Unfortunately, stories of guests sexually harassing housekeepers are all too common, and often go unreported. Fortunately, there is something hotel management can do.
On Tuesday, New Jersey Governor Phil Murphy signed a bill requiring hotels with more than 100 rooms to provide panic buttons for housekeepers to wear. The small devices can be concealed in a pocket and will summon hotel security if pushed. The bill will take effect in January of 2020 and will apply to all nine casinos in Atlantic City, not to mention countless other hotels across the state.
New Jersey is the first state to pass such a bill, though similar legislation is being considered in Florida, Illinois and the state of Washington.
“Today, the lawmakers in New Jersey stood up with my coworkers and I to say no more to guests exposing themselves to us, soliciting us for sex and allowing us to be unsafe as we open the door to a guest room, with no idea what is waiting for us behind it,” Iris Sanchez, a housekeeper at Caesars, told Fox News. “It’s great knowing I’ll be able to come home safe at the end of my shift. I can do my job without being worried.”
Some brands already use panic buttons without it being required by law. According to Reuters, Hilton and Marriott announced last year that they would make alert devices a new standard across their portfolio of hotels by 2020.
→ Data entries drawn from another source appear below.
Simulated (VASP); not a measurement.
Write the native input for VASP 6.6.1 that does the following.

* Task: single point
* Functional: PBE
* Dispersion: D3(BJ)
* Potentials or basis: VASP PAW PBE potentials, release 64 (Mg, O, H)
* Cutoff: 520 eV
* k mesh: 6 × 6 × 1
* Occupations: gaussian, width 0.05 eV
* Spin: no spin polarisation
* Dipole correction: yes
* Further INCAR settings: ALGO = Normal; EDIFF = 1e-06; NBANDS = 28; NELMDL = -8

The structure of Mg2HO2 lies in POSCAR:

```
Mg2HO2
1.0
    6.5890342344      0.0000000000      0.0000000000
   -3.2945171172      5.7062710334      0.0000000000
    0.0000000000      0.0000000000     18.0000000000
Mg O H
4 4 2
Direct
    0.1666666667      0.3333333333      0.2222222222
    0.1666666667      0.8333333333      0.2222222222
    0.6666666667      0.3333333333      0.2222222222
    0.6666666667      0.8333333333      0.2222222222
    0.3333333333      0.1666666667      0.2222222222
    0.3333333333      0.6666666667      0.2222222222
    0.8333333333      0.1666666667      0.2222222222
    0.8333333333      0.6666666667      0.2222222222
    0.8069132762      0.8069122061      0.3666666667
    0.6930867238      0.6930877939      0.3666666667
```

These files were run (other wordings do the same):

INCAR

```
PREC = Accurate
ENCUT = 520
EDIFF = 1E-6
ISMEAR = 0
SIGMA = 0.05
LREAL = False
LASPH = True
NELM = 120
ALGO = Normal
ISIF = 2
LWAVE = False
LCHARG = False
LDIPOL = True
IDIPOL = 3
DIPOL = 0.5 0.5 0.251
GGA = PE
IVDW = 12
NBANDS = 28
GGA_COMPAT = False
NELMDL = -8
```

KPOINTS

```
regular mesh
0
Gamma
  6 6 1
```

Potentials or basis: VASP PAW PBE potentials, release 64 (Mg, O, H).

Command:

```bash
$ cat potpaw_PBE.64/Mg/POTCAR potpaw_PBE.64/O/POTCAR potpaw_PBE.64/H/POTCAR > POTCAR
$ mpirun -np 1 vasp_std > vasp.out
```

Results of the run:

“No one should ever be fearful doing their job, least of all associates on-property who are so vital to the success of our company and our industry,” Arne Sorenson, president and CEO of Marriott International said in a statement last year. “The safety of everyone at our properties is always a top priority as is deterring and combatting harassment of any kind. I’m deeply proud to say our entire industry is unified around these important goals.”